Republican leaders of the Kentucky House of Representatives have fired a staffer who last year claimed she was punished for reporting that lawmakers had sexually harassed her colleague.
Daisy Olivo was the communications director for the House Republican caucus. Nearly a year ago she filed a lawsuit alleging she had been punished for sounding the alarm on an inappropriate relationship between then-House Speaker Jeff Hoover and a staffer.
Olivo’s attorney, Shane Sidebottom, said that she wasn’t given an explanation for her dismissal on Friday.
“Nothing was said. The security showed up at her office and they walked her out of the door today,” Sidebottom said.
House Republican leaders did not return a request for comment on Friday.
Olivo’s firing is the latest development in a sexual harassment scandal that has preoccupied Frankfort over the last year.
Hoover and three other Republicans secretly signed an out-of-court settlement with another member of the House Republican communications office, who claimed she had been sexually harassed by the men.
As part of the arrangement, the lawmakers paid the woman $110,000 and all parties signed a non-disclosure agreement.
Olivo filed a whistleblower lawsuit last year, claiming she had been frozen out of her job for reporting the “inappropriate sexual relationship” between Hoover and the woman who brought forth the harassment claims.
Sidebottom said that Olivo’s firing might factor into the whistleblower case.
“The whole purpose of a whistleblower is to bring claims of retaliation for misconduct or any inappropriate thing,” Sidebottom said.
“Obviously, we’re going to talk and think about this, but it seems to be a continuing pattern of retaliation.”
Olivo’s attorneys have been fighting to release a deposition taken from the lawmakers’ accuser that includes allegations that she was sexually assaulted by Hoover.

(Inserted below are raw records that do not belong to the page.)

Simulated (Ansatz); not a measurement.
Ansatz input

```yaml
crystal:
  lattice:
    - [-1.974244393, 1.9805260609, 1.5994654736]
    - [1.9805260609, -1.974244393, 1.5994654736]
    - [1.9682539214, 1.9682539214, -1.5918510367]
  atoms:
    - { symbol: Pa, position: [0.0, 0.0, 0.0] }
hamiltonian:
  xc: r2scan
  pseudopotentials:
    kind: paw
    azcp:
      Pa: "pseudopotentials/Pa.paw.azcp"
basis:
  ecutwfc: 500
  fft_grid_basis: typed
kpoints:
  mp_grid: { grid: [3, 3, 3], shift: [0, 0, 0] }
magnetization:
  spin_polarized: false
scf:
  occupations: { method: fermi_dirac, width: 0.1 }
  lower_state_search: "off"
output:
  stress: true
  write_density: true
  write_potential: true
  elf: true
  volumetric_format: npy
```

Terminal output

Hoover and two of the other accused lawmakers have been fighting to keep parts of the testimony sealed.
Olivo’s firing comes one day after the House Republican selected a new set of leaders, including the nomination of Rep. David Osborne to be Speaker of the House.
Osborne has been the acting speaker of the House since Hoover resigned, though the chamber never formally voted to replace him.